Hunter’s ultra-conservative approach and lack of tact and communication with his players led to a practical revolution. For Hunter’s part, he bolted the minute the team was bounced after a second-round loss to the New York Rangers after playing three months of coin-flip hockey.

Enter Adam Oates. Oates came to town promising to fix the power play and reinvigorate Caps superstar Alex Ovechkin. He succeeded in both, but little else.

Oates got a pass during the lockout season, but even after a full training camp and full season under Oates’ tutelage (along with first-time NHL assistants Calle Johansson, Blaine Forsythe and Olie Kolzig), it’s still almost impossible to decipher Oates’ systems.

The Caps were mired all season on the wrong side of possession metrics. Their breakouts resembled little more than defensemen — instructed to carry the puck no longer than two seconds at a time — chipping the puck to the neutral zone and hoping the forwards could recover loose pucks. The idea of “dump and chase” became “dump and change” as the Caps spent too much time getting out of their own end all they could once they did so was to go for a line change.
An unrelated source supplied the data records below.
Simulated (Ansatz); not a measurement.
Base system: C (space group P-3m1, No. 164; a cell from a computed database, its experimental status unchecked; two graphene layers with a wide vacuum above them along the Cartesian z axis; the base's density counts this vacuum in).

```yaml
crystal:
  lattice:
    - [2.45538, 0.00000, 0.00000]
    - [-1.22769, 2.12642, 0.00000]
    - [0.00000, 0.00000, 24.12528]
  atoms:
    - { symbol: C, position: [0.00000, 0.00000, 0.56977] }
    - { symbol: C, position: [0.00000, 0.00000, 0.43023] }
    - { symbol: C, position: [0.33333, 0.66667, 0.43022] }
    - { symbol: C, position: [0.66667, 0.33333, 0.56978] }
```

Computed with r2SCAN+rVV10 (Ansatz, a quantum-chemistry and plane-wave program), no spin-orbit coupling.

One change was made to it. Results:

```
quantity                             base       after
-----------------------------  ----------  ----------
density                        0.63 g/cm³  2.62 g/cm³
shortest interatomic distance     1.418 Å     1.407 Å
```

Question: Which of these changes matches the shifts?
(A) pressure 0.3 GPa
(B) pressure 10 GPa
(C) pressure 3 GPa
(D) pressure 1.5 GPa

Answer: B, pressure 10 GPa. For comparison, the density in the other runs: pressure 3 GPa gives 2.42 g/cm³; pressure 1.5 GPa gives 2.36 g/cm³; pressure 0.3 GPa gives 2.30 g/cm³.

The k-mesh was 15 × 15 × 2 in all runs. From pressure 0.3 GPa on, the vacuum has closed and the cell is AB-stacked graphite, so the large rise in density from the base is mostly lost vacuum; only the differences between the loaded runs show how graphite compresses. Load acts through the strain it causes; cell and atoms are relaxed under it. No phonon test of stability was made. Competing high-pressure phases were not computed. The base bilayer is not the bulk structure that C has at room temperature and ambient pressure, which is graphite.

Meanwhile, Oates, buoyed by the success Ovechkin was having nominally playing right wing, insisted playing wingers and defensemen on their natural wings, to the detriment of many. He exiled top-six forwards Martin Erat and Dustin Penner – traded for valuable assets — to fourth line duty, driving Erat out of town in less than a season and neutralizing any benefit Penner might have brought to a playoff chase.

The team carried three goaltenders for six weeks over the winter, turning to untested minor leaguer Philipp Grubauer for a long stretch, completely ignoring Michal Neuvirth and Braden Holtby at times. Eventually, Neuvirth was shipped out unceremoniously at the trade deadline and alienated Holtby, who should be this franchise’s future between the pipes.

All the while, the defensive crew McPhee gave Oates to work with was not up to NHL caliber. The team shuttled AHL journeymen, over-the-hill has-beens and teenagers through the defensive ranks all season long. Rookie winger Tom Wilson made the team, but was relegated to less-then-fourth line minutes, averaging fewer than eight minutes a night, often doing little than punching and getting punched while burning a year off his ELC.

It’s so bad, last week when Alex Ovechkin notched his fifth 50-goal season, it was little more than a footnote — or a punchline — instead of something to celebrate as the “Great 8″ has been a victim of scorn all season as the only man to lead the league in goals and plus/minus as pundits conveniently ignore the fact that Ovechkin’s linemates have a shooting percentage lower than four percent.

And as for that infamously negative plus/minus, Ovechkin has done himself no favors being lax on defense to the point of gliding thought the neutral zone while his man streaked into the slot to score last week. Ovechkin remains engaged and motivated in the offensive end of the ice. In his own end, it’s a crapshoot between distracted and outright contempt for defense at times.

Where’s the joy of the gap-toothed superstar leaping into the glass after a goal, or wearing an oversized floppy hat and sunglasses in an NHL All-Star skills competition. We haven’t seen many glimpses of that Ovi around here for quite some time. He may never be back.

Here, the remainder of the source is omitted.